Toshiba has updated its line of vector engine microcontrollers (MCs) with improvements that it says will allow for more efficiency, better precision, and faster processing in motor applications.
The new TMPM375FSDMG vector engine embedded MC is part of the company's ARM Cortex-M3 core-based TX03 series lineup.
Steve Williams, a product manager in the automotive and mixed-signal controllers division of Toshiba America Electronic Components Inc.'s analog and imaging group, told us in an email that the line is targeted at the designers of control circuits for brushless DC and permanent magnet motors. "It introduces a very small SSOP30 package with flow-through pin layout, and adds an on-chip programmable-gain amplifier for conditioning the back-emf signal from the sense resistors."

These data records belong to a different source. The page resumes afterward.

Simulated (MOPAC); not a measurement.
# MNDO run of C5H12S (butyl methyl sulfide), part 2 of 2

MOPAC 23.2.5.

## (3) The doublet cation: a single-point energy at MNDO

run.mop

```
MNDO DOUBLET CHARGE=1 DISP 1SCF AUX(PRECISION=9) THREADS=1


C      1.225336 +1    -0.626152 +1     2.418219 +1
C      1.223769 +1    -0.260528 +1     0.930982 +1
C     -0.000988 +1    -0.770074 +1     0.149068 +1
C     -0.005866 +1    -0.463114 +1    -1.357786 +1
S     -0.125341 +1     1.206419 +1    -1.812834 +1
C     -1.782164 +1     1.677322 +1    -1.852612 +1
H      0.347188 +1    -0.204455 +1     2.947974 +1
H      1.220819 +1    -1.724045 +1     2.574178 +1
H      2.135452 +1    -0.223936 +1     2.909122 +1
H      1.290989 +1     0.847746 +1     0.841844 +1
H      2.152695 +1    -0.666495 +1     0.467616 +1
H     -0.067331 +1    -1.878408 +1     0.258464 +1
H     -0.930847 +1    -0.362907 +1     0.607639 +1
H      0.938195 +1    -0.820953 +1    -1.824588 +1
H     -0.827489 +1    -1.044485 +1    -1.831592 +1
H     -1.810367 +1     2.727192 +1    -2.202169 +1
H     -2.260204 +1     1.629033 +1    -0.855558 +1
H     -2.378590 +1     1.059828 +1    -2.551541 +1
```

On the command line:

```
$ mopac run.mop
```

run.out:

The TMPM375FSDMG vector engine embedded microcontroller, is the latest member of Toshiba's ARM Cortex-M3 core-based TX03 series lineup. The company says it has updated the line with improvements that will allow for more efficiency, better precision, and faster processing in motor applications. (Source: Toshiba)
Specific applications of the MCs include home appliances (such as washing machines, air conditioners, and refrigerators), motors and pumps, vending machines, and ATMs.
Vector engine MCs are different from typical controllers in that they include a coprocessor that implements field-oriented motor control, or vector control. This can be implemented in software, but that requires "significant CPU processing time," Williams said.
In motor control, as in most feedback control circuits, the time it takes to process the inputs and calculate the control outputs is what limits the control loop iteration speed. The faster you can iterate the control loop, the finer control you have over the system. For a motor, this translates to more efficiency. So the vector engine hardware approach reduces the control loop processing time compared with a purely software approach, enabling higher efficiency and smoother control.
He also explained some of the enhancements to the line.
The M375 includes additional math units for trigonometric calculations and offers inverse Park as well as space vector modulation for the output control. Cost is also a performance metric, and M375 reduces cost in board area by simplifying board layout and trace area, and also by integrating the programmable-gain amp used to process the input signal from the sense resistors.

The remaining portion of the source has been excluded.